Both Alberto Callaspo and Chris Johnson had good stretches at the plate during the first month of the season that, at one point or another, might have made them appear to be good options to play third base full time for the Braves.
But manager Fredi Gonzalez said it was no accident that both veterans were producing in part-time roles. Deploying them in a platoon was the best way for both players to be effective, Gonzalez said, because he could pick the best match ups for either.
Gonzalez doesn’t plan to change his platoon approach at third base now that Johnson is on the disabled list.
“We were mixing and matching with (Johnson) here,” Gonzalez said, and he will do the same with Callaspo, Phil Gosselin and a possible addition from the minor leagues.

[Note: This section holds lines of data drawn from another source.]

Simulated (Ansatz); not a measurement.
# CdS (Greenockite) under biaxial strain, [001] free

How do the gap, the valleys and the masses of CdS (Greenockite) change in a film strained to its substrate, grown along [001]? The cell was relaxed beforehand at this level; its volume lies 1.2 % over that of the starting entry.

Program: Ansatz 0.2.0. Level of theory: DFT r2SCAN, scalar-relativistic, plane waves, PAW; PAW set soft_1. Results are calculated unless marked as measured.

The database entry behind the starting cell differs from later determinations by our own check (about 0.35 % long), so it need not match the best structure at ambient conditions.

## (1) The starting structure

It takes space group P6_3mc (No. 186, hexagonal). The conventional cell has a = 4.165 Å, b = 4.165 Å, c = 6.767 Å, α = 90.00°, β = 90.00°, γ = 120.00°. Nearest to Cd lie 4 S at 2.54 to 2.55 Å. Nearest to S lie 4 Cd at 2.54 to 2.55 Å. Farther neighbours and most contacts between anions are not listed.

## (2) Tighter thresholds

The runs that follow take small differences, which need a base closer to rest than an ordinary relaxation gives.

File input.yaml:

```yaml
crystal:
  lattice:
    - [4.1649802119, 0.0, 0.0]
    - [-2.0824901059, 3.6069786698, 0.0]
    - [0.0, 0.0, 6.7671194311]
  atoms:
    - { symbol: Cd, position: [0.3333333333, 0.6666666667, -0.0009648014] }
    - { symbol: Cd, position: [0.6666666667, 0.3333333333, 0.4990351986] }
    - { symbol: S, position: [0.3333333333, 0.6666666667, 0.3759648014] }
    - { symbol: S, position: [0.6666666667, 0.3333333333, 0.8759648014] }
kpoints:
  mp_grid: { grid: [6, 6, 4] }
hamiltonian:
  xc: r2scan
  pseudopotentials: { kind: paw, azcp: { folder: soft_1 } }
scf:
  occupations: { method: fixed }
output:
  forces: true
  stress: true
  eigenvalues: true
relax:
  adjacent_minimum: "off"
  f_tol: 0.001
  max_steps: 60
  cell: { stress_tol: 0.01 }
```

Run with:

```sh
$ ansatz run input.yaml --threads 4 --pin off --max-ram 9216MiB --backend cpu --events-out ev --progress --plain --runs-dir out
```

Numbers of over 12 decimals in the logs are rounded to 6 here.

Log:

Johnson is expected to miss 3-6 weeks with bone bruises suffered while sliding into second base on Thursday. He had started nine of the first 22 games at third base.
Callaspo started his 11th game at third base on Friday against the Reds. Kelly Johnson has starred two games at third but gets most of his playing time in the outfield. Gosselin has made one start at third and figures to get more playing time there with Chris Johnson out.
The Braves singed Callaspo to a one-year, $3 million contract in the off season and he got off to a slow start when reported to spring camp out of shape. But the switch-hitter produced throughout Grapefruit League play and has been steady during the regular season.
Callaspo entered Friday batting .268 with a .333 on-base percentage, .370 slugging percentage and five strikeouts in 63 plate appearances. Those numbers are in line with his career averages of .268 hitting, .330 OBP, .370 slugging and 8.9 strikeout percentage (plate appearances per strikeout).
Callaspo, a switch-hitter, has made 13 of his 14 overall starts against right-handed starters. He’s also started four games at second base.
“Here’s a guy that doesn’t strike out, puts the ball in play, gets on base,” Gonzalez said. “He can play a couple positions. I’m pleased (with his production). He’s another guy like Gosselin—and you have to put labels on players—but I think he is a guy you give him a breather twice a week, three times a week and you match him up well I think you get a lot of production. If you run him in there every single day he may not be as productive.”
Gosselin, who bats right-handed, had just 20 plate appearances this season entering Friday with six of those as a pinch hitter. He was hitting .211 with a .250 on-base percentage, .263 slugging percentage and three strikeouts.
The Braves selected Gosselin in the fifth round of the 2010 draft. He made his big-league debut in 2013 and last season hit .266 with a .304 OBP in 136 plate appearances.
“I think he’s a major league player,” Gonzalez said of Gosselin. “He can play multiple positions, he can pinch hit. He’s a very valuable piece in the National League team. He can play third, second, short. You can even run him in the outfield like we did in spring training.”
Speaking before Thursday’s game, Gonzalez said he didn’t like to leave Gosselin on the bench for long stretches. He said on Friday he doesn’t want Gosselin or any of his bench players to get stagnant from sitting for too long.
“Going from pinch hit at-bat to pinch hit at-bat, it’s not good for the timing,” Gonzalez said. “Keep him active. Keep him getting at-bats, seeing major league pitching. That’s the reason I don’t like doing it, and I don’t think anybody in the National League likes doing that.
“But it really is a plus to have guys that can play. Sometimes you get pinch hitters that are defensive liabilities and you are scared to death to put them out there for four innings. None of our guys are that way. You can run them out there as long as you want.”